With many files and many cores, fread xargs cat (described below) is about 50x faster than the fastest solution in the top 3 answers.

rbindlist lapply read.delim  500s <- 1st place & accepted answer
rbindlist lapply fread       250s <- 2nd & 3rd place answers
rbindlist mclapply fread      10s
fread xargs cat                5s

Time to read 121401 csvs into a single data.table. Each time is an average of three runs then rounded. Each csv has 3 columns, one header row, and, on average, 4.510 rows. Machine is a GCP VM with 96 cores.

The top three answers by @A5C1D2H2I1M1N2O1R2T1, @leerssej, and @marbel and are all essentially the same: apply fread (or read.delim) to each file, then rbind/rbindlist the resulting data.tables. For small datasets, I usually use the rbindlist(lapply(list.files("*.csv"),fread)) form. For medium-sized datasets, I use parallel's mclapply instead of lapply, which is much faster if you have many cores.

This is better than other R-internal alternatives, but not the best for a large number of small csvs when speed matters. In that case, it can be much faster to first use cat to first concatenate all the csvs into one csv, as in @Spacedman's answer. I'll add some detail on how to do this from within R:

x = fread(cmd='cat *.csv', header=F)

However, what if each csv has a header?

x = fread(cmd="awk 'NR==1||FNR!=1' *.csv", header=T)

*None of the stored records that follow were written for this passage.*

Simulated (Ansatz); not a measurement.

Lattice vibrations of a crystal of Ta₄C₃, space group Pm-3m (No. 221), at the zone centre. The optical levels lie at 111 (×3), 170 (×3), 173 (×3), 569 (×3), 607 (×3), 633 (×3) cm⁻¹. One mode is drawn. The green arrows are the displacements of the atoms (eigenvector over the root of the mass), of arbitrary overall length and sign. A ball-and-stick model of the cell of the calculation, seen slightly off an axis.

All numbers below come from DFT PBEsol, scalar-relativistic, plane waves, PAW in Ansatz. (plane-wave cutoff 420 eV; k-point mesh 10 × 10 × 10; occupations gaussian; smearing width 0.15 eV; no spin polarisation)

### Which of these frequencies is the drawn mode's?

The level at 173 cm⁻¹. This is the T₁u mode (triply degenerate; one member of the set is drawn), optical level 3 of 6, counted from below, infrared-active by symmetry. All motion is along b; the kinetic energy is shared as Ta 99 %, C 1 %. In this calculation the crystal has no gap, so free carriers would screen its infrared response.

And what if you have so many files that the *.csv shell glob fails?

x = fread(cmd='find . -name "*.csv" | xargs cat', header=F)

And what if all files have a header AND there are too many files?

header = fread(cmd='find . -name "*.csv" | head -n1 | xargs head -n1', header=T)
x = fread(cmd='find . -name "*.csv" | xargs tail -q -n+2', header=F)
setnames(x,header)

And what if the resulting concatenated csv is too big for system memory? (e.g., /dev/shm out of space error)

system('find . -name "*.csv" | xargs cat > combined.csv')
x = fread('combined.csv', header=F)

With headers?

system('find . -name "*.csv" | head -n1 | xargs head -n1 > combined.csv')
system('find . -name "*.csv" | xargs tail -q -n+2 >> combined.csv')
x = fread('combined.csv', header=T)

Finally, what if you don't want all .csv in a directory, but rather a specific set of files? (Also, they all have headers.) (This is my use case.)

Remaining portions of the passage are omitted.